Jeff Ballabon | |
Nationality: | American |
Alma Mater: | Yale Law School Yeshiva University |
Jeff (Jeffrey) Ballabon is an American media executive, lobbyist, political advisor, and consultant.
Ballabon was born and raised in an Orthodox Jewish family[1] in New York City. He received undergraduate degrees from the Ner Israel Rabbinical College and Yeshiva University, and a JD from Yale Law School. During law school, he interned at the State of Israel's Ministry of Justice, where he worked on the formulation of Israel's .
Ballabon began his career in government in the 1990s as legislative counsel to Senator John C. Danforth, and Republican counsel to the United States Senate Committee on Commerce, Science, and Transportation.He was responsible for a number of initiatives, including the creation of the Troops to Teachers program.[2]
As a government relations and communications consultant and political adviser, Ballabon has run his own companies, Ballabon Group, B2 Strategic, and Short Cove Advisors, and has been the New York affiliate of Washington, D. C.'s, The Livingston Group. His clients have included media, energy, biotech, intellectual property, health care and defense companies, real-estate developers, law firms, private investment funds, non-profits, and political candidates and campaigns.
As a media executive, he served as senior vice president of communications for CBS Corporation, overseeing public relations and communications for CBS News, and as head of government relations and public policy for Primedia and Court TV.

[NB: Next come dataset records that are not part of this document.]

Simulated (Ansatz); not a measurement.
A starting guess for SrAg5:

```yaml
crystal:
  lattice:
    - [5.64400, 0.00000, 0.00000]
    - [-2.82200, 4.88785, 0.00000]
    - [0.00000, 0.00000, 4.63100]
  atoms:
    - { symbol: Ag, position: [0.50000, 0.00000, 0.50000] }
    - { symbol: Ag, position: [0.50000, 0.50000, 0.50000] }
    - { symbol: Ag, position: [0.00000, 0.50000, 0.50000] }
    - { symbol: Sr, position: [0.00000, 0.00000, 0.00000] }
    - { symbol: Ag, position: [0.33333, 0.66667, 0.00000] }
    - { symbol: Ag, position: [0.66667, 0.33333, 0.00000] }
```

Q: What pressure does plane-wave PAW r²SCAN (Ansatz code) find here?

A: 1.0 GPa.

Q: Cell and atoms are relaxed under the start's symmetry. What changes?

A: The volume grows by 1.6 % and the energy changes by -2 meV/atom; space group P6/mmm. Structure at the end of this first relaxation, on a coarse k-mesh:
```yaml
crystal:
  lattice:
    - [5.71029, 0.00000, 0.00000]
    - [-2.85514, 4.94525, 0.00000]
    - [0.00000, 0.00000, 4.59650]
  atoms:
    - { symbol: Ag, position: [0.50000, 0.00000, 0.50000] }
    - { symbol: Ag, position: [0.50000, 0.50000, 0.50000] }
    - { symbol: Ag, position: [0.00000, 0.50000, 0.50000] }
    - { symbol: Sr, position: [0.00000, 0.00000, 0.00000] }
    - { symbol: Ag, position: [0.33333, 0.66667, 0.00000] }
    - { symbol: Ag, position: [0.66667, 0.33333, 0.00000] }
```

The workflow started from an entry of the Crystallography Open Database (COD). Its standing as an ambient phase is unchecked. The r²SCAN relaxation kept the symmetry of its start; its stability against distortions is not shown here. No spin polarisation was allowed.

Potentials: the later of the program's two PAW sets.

At CBS, he originated the rebranding of the network's CBS Reports television documentary brand into a new coordinated cross-platform brand. Its 2009 debut of the CBS Reports concept, CBS Reports: Children of the Recession, won the Columbia School of Journalism's Alfred DuPont Award. Ballabon was CBS News' spokesman during high-profile litigation, including the Dan Rather v CBS Corp. "Memogate" litigation and the alleged attempted blackmail of Late Night host David Letterman by a CBS News producer. He helped launch shows, including CBS News' new morning show, and integrate CBS News' online "new media" reporting and presence with traditional CBS News television and radio. On the death of Walter Cronkite, Ballabon oversaw CBS' dissemination of all media about Cronkite worldwide and media, publicity, and event coordination of Cronkite's funeral and CBS's Lincoln Center tribute to Cronkite.
Ballabon led public policy on a range of issues for Primedia, including online properties, over 300 magazine titles, and 18 satellite television networks.[3] Ballabon managed policy for these companies and titles including About.com, IntelliChoice, Channel One News, Films for the Humanities and Sciences, Films Media Group, Workplace Learning, Homeland One, Law Enforcement Television Network, Fire and Emergency Training Network, as well as magazine companies and titles, including Weekly Reader, Tiger Beat, Seventeen, Modern Bride, New York, Soap Opera Digest, Guns & Ammo, Shotgun News, Automobile, Motor Trend, Hot Rod, Lowrider, Bike, Powerboat & Motoryacht, Skateboarder, and Snowboarder. Primedia's Channel One News, an advertising-supported in-school news show, had become a political target. Among the issues he oversaw were federal and state campaigns, challenges to advertising content in schools, privacy and data collection, postal rates, state taxes and numerous other issues.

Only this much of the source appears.